American heritage under the hammer today...



2015-06-26 11:42:09

American heritage under the hammer today...

Birth of the State of California documents at auction

Included within the Bonhams & Butterfields' Fine Books & Manuscripts auction are two remarkable documents dating from the birth of the State of California:

The first is a registrar leaf from the 1849 California State Constitutional Convention signed and inscribed by 46 members of the delegation.

Signatures include those of Henry W. Halleck who would later serve as a Union general in the Civil War; Robert Semple, president of the Convention; and John Sutter, owner of the land where gold was first discovered in California.

Each leaf includes the signatures, place of birth, residence, and age of each Delegate "convened in general Convention on the 1st day of September 1849 "at Monterey, to frame a State Constitution for California."

The accompanying document is believed to be a preliminary signatory page prepared for a printed version of the Constitution.

The text at the upper margin reads: "Signatures of the Delegates assembled in Convention in Colton Hall September & October 1849 to form the first Constitution of California."

Each individual signature sits on a penciled line, and spaces for the five delegates who haven't signed are marked with annotations.

In preparation for statehood, California Military Governor Bennet Riley issued a proclamation in June 1849 calling for the election of delegates to a convention designed to craft a state constitution.

Riley called for the election of 37 delegates, apportioning representatives to the various settlements in California; 48 delegates would eventually serve.

Only a handful of delegates were native-born Californians, the rest were from the east coast, south, and Europe.

The Convention was in session 43 days; members adopted the Constitution on October 10 and adjourned three days later.

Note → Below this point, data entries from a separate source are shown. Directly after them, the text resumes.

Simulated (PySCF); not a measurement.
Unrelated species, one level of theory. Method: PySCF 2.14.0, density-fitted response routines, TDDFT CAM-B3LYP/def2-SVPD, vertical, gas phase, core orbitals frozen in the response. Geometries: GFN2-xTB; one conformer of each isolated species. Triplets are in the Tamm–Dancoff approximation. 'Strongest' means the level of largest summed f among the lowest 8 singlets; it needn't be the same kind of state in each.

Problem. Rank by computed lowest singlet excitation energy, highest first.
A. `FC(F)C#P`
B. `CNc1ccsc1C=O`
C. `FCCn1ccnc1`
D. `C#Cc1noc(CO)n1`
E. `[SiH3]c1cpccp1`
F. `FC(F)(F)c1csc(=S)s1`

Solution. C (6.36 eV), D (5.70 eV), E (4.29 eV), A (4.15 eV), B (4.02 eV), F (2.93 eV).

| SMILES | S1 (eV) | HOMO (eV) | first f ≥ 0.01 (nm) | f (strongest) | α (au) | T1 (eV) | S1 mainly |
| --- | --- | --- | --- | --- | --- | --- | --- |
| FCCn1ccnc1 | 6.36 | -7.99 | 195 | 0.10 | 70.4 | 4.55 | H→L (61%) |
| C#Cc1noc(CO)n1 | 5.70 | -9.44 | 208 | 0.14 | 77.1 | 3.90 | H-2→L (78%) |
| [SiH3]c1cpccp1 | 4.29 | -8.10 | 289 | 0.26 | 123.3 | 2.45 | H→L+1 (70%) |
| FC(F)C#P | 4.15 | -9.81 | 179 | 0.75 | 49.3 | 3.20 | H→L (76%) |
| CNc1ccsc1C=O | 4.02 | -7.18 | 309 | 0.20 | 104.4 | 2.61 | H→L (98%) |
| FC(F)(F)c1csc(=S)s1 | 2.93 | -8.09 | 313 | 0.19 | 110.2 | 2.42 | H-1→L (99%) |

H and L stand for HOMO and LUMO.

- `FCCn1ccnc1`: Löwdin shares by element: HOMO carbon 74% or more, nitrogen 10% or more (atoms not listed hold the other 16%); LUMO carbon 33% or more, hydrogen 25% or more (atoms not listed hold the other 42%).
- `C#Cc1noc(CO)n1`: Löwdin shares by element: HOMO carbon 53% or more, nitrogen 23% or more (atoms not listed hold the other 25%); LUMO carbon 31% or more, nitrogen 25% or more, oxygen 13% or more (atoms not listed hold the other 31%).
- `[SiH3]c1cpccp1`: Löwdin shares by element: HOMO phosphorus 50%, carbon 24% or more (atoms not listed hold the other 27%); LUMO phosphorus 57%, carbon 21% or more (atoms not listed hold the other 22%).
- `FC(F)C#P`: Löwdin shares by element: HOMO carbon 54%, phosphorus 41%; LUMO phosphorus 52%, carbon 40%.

In preparation for the state's admission to the union, the constitution clearly spells out California's identity as a free state, declaring that "all men are by nature free and independent" and that "Neither slavery, nor involuntary servitude ... shall ever be tolerated in this state."

The documents havebeen passed downthrough an old California family with ties to the Santa Clara valley region.

The two documents are expected to bring $10,000-15,000 when auctioned tomorrow to coincide with the 160th anniversary of the Convention.